To meet the need for a piezoelectric six-axis force sensor active design based on its static characteristics, this work researches the active design method of the piezoelectric six-axis force sensor's static characteristics based on preliminary studies. Piezoelectric quartz is selected for the force sensing elements. The operating principle of the six-axis force sensor is analyzed, and an eight-point support structure based on a double quartz crystal chip group is proposed. Furthermore, a static analytical/mathematical model is built, a numerical finite element model of the piezoelectric six-axis force sensor is set up, and the active design theory of this type of sensor is established. The correctness of the active design theory is verified by the calibration results from the piezoelectric six-axis force sensor experimental prototype, and the conclusions of the study reveal the main factors that affect the six-axis force sensor's static characteristics.

2. Measurement Principle and Structure Model

According to the structural characteristics of the piezoelectric element inside the piezoelectric force sensor, the force sensor can be divided into two types, including the integral structure and disaggregated structure. The integral structure piezoelectric force sensor consists of an internal piezoelectric element in the form of a complete wafer or annular plates. The disaggregated structure of the piezoelectric force sensor includes a number of piezoelectric elements, which are evenly arranged according to specific rules. The integral structure can reduce the cross-sectional area of the sensor, but its number of measurement dimensions cannot exceed four, which is not suitable for large-size structures. Therefore, it is difficult to miniaturize this sensor using MEMS technology. Therefore, a piezoelectric element multi-point support structure should be used if the piezoelectric elements are expected to achieve multi-axis force measurements of more than four dimensions.

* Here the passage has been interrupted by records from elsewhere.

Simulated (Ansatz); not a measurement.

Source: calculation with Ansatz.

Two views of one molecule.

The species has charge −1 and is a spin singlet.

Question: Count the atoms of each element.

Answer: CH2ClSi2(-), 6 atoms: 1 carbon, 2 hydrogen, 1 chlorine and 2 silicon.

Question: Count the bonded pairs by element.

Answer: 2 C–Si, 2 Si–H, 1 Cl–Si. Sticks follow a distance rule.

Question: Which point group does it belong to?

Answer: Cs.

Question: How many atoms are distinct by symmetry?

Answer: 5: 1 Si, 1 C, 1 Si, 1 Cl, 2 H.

2.1. Measurement Principle

The experimental prototype of the piezoelectric six-axis force sensor is shown in Figure 1a. Piezoelectric quartz is chosen for the sensing element and the conversion element of this six-axis force sensor. Assuming that the measured forces/torques are f_x, f_y, f_z, m_x, m_y and m_z, the piezoelectric quartz crystal chip groups response outputs are F_X, F_Y, F_Z, M_X, M_Y and M_Z. The piezoelectric six-axis force sensor is composed of upper cover (1), electrode (2), shell (3), inner cylinder (4), piezoelectric quartz crystal chip group (5) and lower cover (6). The quartz crystal chip groups are clamped between the upper cover and lower cover and are symmetrically distributed on the upper surface of the quartz crystal chip group's mounting boss. To improve the impedance characteristics and anti-jamming performance of the piezoelectric six-axis force sensor (as mentioned in reference [1]), the piezoelectric quartz crystal chip groups are designed for a double-layer structure.

Figure 1b shows the structural schematic and layout of the quartz crystal chip groups within the piezoelectric six-axis force sensor. Eight quartz crystal chip groups are evenly distributed on the same distribution circle. Four groups of Y0⁰-crystals are distributed on the nodes of the X and Y axes and the quartz crystal chip groups distribution circle and are used for the measurement of f_x, f_y and m_z. Four groups of X0⁰-crystals are distributed on the other locations and are used for the measurement of f_z, m_x and m_y. Each group quartz crystal chip group corresponds to a one-channel output signal and can obtain 6-channel signals via pretreatment of 8-channel signals, and the six-axis forces can be measured via operation of a decoupling matrix. Equation (1) represents the 8-channel signal to 6-channel signal conversion expression in which the subscript letters represent the spatial axes and the value index indicates the number of quartz chip groups:

$$\{\begin{array}{l}{F}_X=k_{f_x}\left(F_{Y1}-F_{Y5}\right)\\ F_Y=k_{f_y}\left(F_{Y3}-F_{Y7}\right)\\ F_Z=k_{f_z}\left(F_{Z2}+F_{Z4}+F_{Z6}+F_{Z8}\right)\\ M_X=k_{m_x}[(F_{Z2}+F_{Z8})-(F_{Z4}+F_{Z6})]\\ M_Y=k_{m_y}[(F_{Z6}+F_{Z8})-(F_{Z2}+F_{Z4})]\\ M_Z=k_{m_z}\left(F_{X1}+F_{X3}+F_{X5}+F_{X7}\right)\end{array}$$

(1)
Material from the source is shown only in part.